Reserve buffer strengthens peso resilience

From AB Capital's The Opening Bell: Three Moves
Event
The BSP reported that gross international reserves (GIR) rose to US$112.5bn in January, a 16-month high, covering 7.5 months of imports and 4.1x short-term debt. Gains were driven by stronger inflows and higher gold valuations.
View
We think elevated GIR reinforces macro stability despite Php volatility near P58-59/US$ levels. Strong structural inflows from remittances, BPO revenues, and tourism help anchor expectations. In our view, higher GIR reduces tail risks rather than reversing underlying FX pressures.
Catalyst
Key catalysts include Fed policy shifts and BSP intervention signals. If GIR stays above US$110bn, FX volatility may remain contained, though, a faster US$ rally could still pressure the Php.
Action
We favor property names and conglos that benefit from currency stability, including MEG (due to its US$ debt) and GTCAP (due to dollar-sensitive import cost for Toyota). Stable reserves lower external vulnerability, supporting risk appetite, while importers may see limited downside if Php weakness remains contained.

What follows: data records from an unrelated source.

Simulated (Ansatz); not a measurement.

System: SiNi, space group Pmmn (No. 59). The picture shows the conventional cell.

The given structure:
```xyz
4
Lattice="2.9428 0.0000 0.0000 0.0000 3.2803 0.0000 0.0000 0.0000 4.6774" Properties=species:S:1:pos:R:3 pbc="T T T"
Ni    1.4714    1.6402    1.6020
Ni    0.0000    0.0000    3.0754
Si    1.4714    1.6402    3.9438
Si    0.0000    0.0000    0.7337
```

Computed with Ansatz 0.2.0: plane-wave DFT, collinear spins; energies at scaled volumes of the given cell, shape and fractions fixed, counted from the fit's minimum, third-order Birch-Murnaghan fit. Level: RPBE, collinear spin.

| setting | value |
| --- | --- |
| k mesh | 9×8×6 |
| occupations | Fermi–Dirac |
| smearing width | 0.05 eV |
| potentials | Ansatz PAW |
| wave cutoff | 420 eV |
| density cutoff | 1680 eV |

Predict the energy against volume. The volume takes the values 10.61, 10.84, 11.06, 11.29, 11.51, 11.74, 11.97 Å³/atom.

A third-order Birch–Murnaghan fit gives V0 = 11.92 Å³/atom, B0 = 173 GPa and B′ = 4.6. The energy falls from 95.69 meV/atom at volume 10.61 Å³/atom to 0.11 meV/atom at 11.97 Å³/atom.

Disclaimer: The information, analyses, and views contained herein is based on sources which we, AB Capital Securities, believe are reliable, but is not guaranteed by us and is not to be considered all inclusive. It is not to be construed as an offer or solicitation of an offer to sell or buy the securities herein mentioned. AB Capital Securities and its Directors and Officers and/or members of their families may have a position in the securities herein mentioned and may make purchases and/or sales of the securities from time to time in the open-market and otherwise.